How could they fall for it?! You ask yourself, until it happens to you. Some of these frauds are not so obvious. I received an email once from one of my cousin’s email accounts. It said that she’d been mugged in Malaysia and lost all her personal items. My cousin was indeed in Malaysia and this sounded awful, so I read on. ‘My wallet has been stolen and I need some money desperately.’ That’s where I stopped, because I knew she’d never ask me for money – mostly because she knows that I don’t have any.
Oh, some of them appear to be the perfect English gentlemen! A friend of mine was desperate to get tickets to Wimbledon and on twitter stumbled upon a ‘man’ who claimed to have some. Despite having read warnings she was willing to take a chance to avoid the 10 hour queues. It was indeed too good to be true. The person she had been in touch with was fluent in English and was a polite gentleman until the money was transferred to his account. Then as if by magic, poof, he disappeared into thin air. His twitter account had vanished from the Twittersphere and he didn’t respond to any texts or calls.
They don’t care how much money you have – or don’t have. They will send you into overdraft and max-out your credit card if they without a second thought.

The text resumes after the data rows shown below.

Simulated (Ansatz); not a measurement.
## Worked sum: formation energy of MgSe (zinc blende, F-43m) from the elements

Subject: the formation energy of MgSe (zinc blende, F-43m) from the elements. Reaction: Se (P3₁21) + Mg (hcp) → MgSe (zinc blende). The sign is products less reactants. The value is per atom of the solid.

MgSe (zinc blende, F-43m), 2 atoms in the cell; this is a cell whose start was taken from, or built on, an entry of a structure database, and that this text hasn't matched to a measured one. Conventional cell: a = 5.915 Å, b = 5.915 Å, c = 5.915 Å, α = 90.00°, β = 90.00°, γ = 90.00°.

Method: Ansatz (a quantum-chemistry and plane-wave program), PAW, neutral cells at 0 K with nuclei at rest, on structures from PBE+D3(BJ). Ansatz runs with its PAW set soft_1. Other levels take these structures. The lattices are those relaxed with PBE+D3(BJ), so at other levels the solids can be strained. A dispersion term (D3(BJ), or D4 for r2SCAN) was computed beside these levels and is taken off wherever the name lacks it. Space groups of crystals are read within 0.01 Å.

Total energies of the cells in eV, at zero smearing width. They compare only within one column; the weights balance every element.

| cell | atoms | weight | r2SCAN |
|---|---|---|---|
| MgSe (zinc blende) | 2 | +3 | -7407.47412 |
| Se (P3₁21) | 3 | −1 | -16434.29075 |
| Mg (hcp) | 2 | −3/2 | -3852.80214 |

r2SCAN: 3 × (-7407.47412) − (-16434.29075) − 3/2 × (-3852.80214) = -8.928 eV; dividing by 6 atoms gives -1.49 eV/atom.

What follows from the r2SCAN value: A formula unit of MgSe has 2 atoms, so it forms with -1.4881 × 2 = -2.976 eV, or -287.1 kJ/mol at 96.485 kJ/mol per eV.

They can be people you are in contact with every day – neighbours, family, friends. Please don’t start being suspicious of everyone around you – just be alert. Many a small business has gone bust under the hands of a ‘trusted employee’.
Baggy jeans sagging so low their Calvin Klein’s (possibly purchased by you) are revieled? Or a suit maybe? Fraudsters come in all shapes and sizes! And all ages too. They don’t have a ‘look’.
The same is true of online fraudsters. They may have a website that looks legitimate and professional – like Viagogo – but they’re still out to steal your money as best they can!